A five-mile radius encompasses Ashburn’s three high schools. Over the previous four seasons those three programs — Stone Bridge, Broad Run and Briar Woods — have claimed four state football championships, transforming the suburban Loudoun County community into a burgeoning football hotbed. This fall, three of the area’s top quarterbacks also happen to reside there, each with title expectations.
Briar Woods sophomore Trace McSorley is back at the helm for a team expected to contend for a second straight Virginia AA Division 4 state championship; Broad Run senior Connor Jessop, coming off an injury-marred junior season, is eager to make up for lost time; and Stone Bridge junior Ryan Burns holds four Division I scholarship offers — including one from Stanford — before he has thrown a varsity pass.

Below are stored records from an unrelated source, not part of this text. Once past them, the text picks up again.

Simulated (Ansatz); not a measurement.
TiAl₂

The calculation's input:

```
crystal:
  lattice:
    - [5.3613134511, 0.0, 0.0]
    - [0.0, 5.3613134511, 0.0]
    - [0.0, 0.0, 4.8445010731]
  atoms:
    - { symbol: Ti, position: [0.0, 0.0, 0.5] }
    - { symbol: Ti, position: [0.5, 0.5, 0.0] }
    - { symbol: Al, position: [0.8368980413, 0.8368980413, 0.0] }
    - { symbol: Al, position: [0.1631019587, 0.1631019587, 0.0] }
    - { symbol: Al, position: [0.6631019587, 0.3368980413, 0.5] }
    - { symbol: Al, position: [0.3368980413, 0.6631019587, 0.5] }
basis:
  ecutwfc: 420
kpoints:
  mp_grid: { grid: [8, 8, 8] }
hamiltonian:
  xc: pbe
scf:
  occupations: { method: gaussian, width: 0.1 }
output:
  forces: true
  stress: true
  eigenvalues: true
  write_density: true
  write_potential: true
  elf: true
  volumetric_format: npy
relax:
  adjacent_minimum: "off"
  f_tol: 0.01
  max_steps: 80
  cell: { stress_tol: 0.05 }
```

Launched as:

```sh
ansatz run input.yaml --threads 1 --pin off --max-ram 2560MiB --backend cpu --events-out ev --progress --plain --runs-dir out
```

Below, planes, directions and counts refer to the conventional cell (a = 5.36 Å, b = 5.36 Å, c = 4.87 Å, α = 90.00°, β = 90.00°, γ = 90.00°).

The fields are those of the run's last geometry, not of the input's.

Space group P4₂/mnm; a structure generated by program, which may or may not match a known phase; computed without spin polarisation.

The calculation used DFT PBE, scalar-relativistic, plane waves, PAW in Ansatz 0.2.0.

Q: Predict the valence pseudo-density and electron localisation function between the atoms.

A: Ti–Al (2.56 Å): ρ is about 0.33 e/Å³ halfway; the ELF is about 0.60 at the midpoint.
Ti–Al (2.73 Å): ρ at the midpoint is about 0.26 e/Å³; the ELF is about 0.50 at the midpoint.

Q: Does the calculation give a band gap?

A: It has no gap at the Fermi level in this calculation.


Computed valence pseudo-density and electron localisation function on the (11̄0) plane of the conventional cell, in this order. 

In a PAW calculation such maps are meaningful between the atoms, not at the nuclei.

Together, the trio is expected to be the most talented crop of quarterbacks Ashburn has ever seen.
“These are three really, really talented, really capable guys,” said Larry Kennan, who has worked with Burns and McSorley and is a former NFL offensive coordinator. “If you had three guys like them in the same state you’d feel good about it, and here they are in the same town. I’m blown away by it.”
At 6 feet 5 and 220 pounds, Burns looks the part of the prototypical college-ready quarterback. He’s got the arm strength and athletic ability to make all the throws and an offensive system that should allow him to flourish for the No. 2 Bulldogs.
After transferring to Stone Bridge his freshman year, Burns injured his non-throwing shoulder on a running play while serving as the team’s backup last season, missed the rest of the year and was forced to watch from the sideline as the Bulldogs fell to Phoebus in the Virginia AAA Division 5 state final for a second consecutive year. Now he’ll be given the chance to lead Stone Bridge’s vaunted single-wing/spread offense and validate all the attention he’s already received.
“It’s been a huge tradition here,” Burns said of playing quarterback at Stone Bridge. “I’m not trying to do anything special. Not really paying any attention to any pressure, just going along with it and hopefully we’ll do good this year.”
Over the last two years, Kennan has worked closely with Burns to develop the arm mechanics and coverage-reading ability that have made him one of the most highly sought-after recruits in the area. This summer, McSorley joined those lengthy Sunday morning sessions and also worked out with Jessop at Maryland and University of Virginia camps.
One year ago, Jessop would have been the likeliest of the three to have college scouts fawning over him. Fresh off a state championship season in 2009, the confident redhead appeared poised to showcase his mobility, field vision and the arm he grooms as the Spartans’ shortstop every spring in Coach Matt Griffis’s high-octane offense. But a broken collarbone suffered in Week 2 derailed those plans. He missed eight games, and now is hoping to carry the momentum from his final three contests of last season — in which he threw for more than 800 yards and nine touchdowns in the playoffs — into an eye-opening senior campaign, one that coincides with the Spartans’ move up to AAA (the state’s largest enrollment classification). His lone scholarship offer to date is from Richmond.